Search vs social discovery is a debate that’s been going on since Twitter’s ascendancy as a link discovery machine. TheMediaBriefing has an interesting piece that suggests hybrid discovery is the eventual goal – a blended approach that ignores neither option. It’s a sensible conclusion, though I don’t share the belief that search traffic is necessarily disloyal – or that social media traffic is necessarily loyal. Both are used too broadly by too many readers to be so easily characterised.
Search is private, while social is public (at least to some degree, depending on your privacy settings). People will search very honestly for what they want to see, and will express ignorance, voyeurism or an interest in the salacious in the secure knowledge – or at least the reasonable belief – that no one but Google will ever see that information about them. Google autocomplete suggestions are full of quiet questions asked by millions in private.
But through social media, people will share what they think makes them look more like the idealised version of themselves. We use social media to construct our identities for other people to consume, and in so doing we share what other people will think we look good for sharing. For the most part we’ll ask stupid questions, or difficult ones, for the purposes of illuminating a facet of ourselves or to call for interaction with others – not necessarily to gain information. We’ll share what outrages us in order to comment on it, but read what interests us without sharing if we can’t fit it in to our constructed identity.
This is one reason why frictionless sharing is a problem: what we read and what we want to tell others we read are two vastly different things. It’s also one reason why social and search end up positioned as adversaries, when in fact they are complementary allies. Search discovery for publishers is not serendipitous; it relies on information-seeking queries, on individuals being interested enough in something specific to type words into a page and select from what appears there. It isn’t about teasing headlines or making someone wonder about what comes next; it’s about being as relevant as possible right there and then. Often, that includes personalisation, or simply being a reader’s preferred source for a story; loyal readers come through search as well.
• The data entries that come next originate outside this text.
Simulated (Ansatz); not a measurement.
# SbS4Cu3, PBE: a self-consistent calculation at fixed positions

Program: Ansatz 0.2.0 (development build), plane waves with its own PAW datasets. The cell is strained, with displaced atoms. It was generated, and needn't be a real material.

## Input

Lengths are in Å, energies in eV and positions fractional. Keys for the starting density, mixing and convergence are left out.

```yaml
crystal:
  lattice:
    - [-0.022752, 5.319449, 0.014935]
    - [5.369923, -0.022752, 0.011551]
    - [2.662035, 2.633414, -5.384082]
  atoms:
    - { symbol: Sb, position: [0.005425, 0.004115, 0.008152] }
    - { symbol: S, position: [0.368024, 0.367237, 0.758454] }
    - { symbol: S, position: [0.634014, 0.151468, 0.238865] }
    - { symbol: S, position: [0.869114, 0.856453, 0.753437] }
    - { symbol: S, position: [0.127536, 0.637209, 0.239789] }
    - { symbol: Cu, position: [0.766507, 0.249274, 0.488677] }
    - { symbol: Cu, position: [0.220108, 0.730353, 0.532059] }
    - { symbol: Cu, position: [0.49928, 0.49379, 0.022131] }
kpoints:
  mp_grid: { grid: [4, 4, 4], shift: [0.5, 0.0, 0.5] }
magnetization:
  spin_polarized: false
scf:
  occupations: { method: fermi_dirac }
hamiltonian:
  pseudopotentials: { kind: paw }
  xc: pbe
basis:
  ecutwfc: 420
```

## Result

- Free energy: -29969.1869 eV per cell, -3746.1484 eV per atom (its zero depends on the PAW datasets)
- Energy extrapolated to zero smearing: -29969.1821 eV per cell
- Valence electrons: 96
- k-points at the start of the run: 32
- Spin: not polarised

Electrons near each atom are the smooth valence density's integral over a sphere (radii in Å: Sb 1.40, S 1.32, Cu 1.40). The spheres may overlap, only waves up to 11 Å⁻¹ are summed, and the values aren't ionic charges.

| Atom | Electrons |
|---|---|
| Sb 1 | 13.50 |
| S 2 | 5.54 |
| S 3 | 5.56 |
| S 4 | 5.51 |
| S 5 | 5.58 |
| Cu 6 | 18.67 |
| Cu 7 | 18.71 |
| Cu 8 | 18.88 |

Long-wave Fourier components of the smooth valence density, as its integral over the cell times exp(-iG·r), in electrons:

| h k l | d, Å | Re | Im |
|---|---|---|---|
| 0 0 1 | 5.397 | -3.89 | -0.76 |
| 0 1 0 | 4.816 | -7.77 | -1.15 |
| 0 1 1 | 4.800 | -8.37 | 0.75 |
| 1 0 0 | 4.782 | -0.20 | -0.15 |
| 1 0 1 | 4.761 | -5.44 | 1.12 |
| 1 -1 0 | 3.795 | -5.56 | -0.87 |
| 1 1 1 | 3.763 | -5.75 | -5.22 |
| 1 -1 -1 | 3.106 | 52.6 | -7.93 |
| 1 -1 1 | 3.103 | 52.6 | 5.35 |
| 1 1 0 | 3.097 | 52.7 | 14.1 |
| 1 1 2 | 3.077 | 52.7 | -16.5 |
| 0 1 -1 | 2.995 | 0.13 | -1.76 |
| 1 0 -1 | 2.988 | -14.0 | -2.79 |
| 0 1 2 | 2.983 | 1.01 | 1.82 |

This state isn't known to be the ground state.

Social discovery, by contrast, is about stumbling upon something potentially interesting because it’s been passed on by friends or by individuals you trust. It’s about not knowing you wanted to read something until it’s in front of your face. And a successful social piece works because you enjoy reading it, and you want to pass it on, and so do dozens of others. But social discovery happens as an interruption to the flow of doing something else; you move seamlessly from browsing Twitter/Facebook/Reddit/wherever to a different site for a link, then hit the back button and return to your browsing. It’s a diversion, not a journey in its own right.
Because of the commercial sensitivity around reach and discovery for publishers, an awful lot of inaccuracies get cheerfully spread online. For some time, there’s been a popular conception that search and social are fundamentally at odds, when in fact they’re often fundamentally intertwined. Plenty of news organisations reach the same people with both, at different times, with different articles. And plenty of pieces work perfectly for both, because they both illuminate a relevant issue for those directly interested, and make for interesting reading for those who didn’t yet know they cared. As Jackson says, what matters most is making content people want to consume. Making sure they can find it is the second step.
Interesting piece – thanks for this Mary.
Regarding the seeming lack of serendipity in search, I’d contend that this is becoming less and less the case. Or, more precisely, that enterprise search (Google, Bing, etc.) is more and more offering up paths of discovery to related resources, rather than simply returning information strictly relevant to a query.
This is epitomized by Google’s ever-growing Knowledge Graph (and its increasing number of physical manifestations in the SERPs). For example, if you search for “guglielmo marconi” you’ll now see a carousel of figures related to Marconi for which others search (Albert Einstein, Thomas Edison, etc.) as well as a Knowledge Graph information box with linked entries about Marconi’s life, inventions, and so on.
While these are not wholly serendipitous connections (because they are based on entities that are somewhat related), this nonetheless goes well beyond the now anachronistic “10 blue links” directly offered in response to an informational query. I think publishers need to understand and explore these changes in order to better leverage them.
In regard to “search vs. social” I smiled when I read “there’s been a popular conception that search and social are fundamentally at odds,” because that’s precisely the opposite of how both search and social marketers have long conceived of the relationship between the two areas.
And while it has not yet played out explicitly in this fashion, social activity has long being touted as the heir apparent to the web page links that are crucial to the search engines in the ranking of documents. That is, links are considered “votes” for a resource, and a page with a large number of quality links will outrank a page on the same subject that have has fewer and/or lesser quality links (in broad strokes, as there’s a ton of nuance that I’ve omitted).
Furthermore, the relationship between search and social is often direct, as you can see now with some branded queries in Google that will generate a vertical showing posts from Google+ (e.g. “new york times”), or Bing queries that include a vertical with Facebook and/or Twitter results.
Thanks Aaron – those are really good points. I do think, though, that as much as Google and Bing are increasingly serving related results and using social signals to improve search relevance, they’re still seeking relevance to an information-seeking query, which isn’t the same thing as serendipitous stumbling across something a user didn’t know they wanted. That I think is something search is always going to struggle with, because it’s not telepathic. Even on social media the chances of that happening are only as good as the networks an individual user builds to encourage it.
Incidentally, the earliest links I found that frame search and social as dichotomous but in need of integration within a business are from 2006-7. I wonder if the idea of them being fundamentally at odds has primarily existed as a straw person for search and social marketers to write against, and in writing against it they’ve lent it more authority than it would otherwise have had.